G
The adjuster is spring loaded in the sense that it is dis-engaged from the screw that it turns when it is at it's normal/neutral state. [Out]. It has no set position until it is pushed into the pump.
So, in order for it to change the adjuster screw in the pump, it first has to be pushed IN and turned slowly until you feel it slip into a screw slot. It is only then that it is engaged into the adjuster slot and only now will you be able to turn it [ you will then feel/hears the little 'clicks' as you turn it . Each click is a set amount of turn/degree increment . I like to start w/two clicks and then tweak down to one at a time for final balance.
The reason this knob is spring loaded is b/c the adjuster slot that it engages in the pumps interior is spinning when the engine is running. So, the spring loading keeps the knob out of the screw slot
and can only be engaged when the pump is not turning and the knob is pushed in to engage it. [ meaning , never push the knob in w/engine running]. This is the reason you do not see a set position on the knob. When it is in it normal state , it has NO position, as it is simply rotating free as you turn it [ Neutral]. It only has a definate position when it is engaged in the screw slot when pushed IN.

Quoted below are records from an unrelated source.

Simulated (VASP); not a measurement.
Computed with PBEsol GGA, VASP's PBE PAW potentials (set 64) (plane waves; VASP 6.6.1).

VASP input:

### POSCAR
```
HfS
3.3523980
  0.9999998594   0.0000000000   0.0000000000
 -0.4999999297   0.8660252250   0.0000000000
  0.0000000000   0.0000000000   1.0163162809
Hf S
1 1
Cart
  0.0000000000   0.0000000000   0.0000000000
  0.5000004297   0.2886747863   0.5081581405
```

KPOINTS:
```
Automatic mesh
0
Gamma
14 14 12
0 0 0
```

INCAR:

Simply put , there is just an adjuster screw in the pump that has to be adjusted and the knob is just a screwdriver that has to be pushed into the slot , but can't when the pump is running b/c the screw slot is turning. So, just imagine the knob as a lillte spring loaded screwdriver ..where you have to feel around for it to get in the screw slot b/c you can not see the slot in the pump.
Of utmost importance is these adjustments are only to be considered after all links are properly adjusted and ignition timing is set. The combo balance of idle air bleed /pump fuel mix/and RPM are the final tweaking that this adjustment adresses..
There are some real good procedure on this in the archieves...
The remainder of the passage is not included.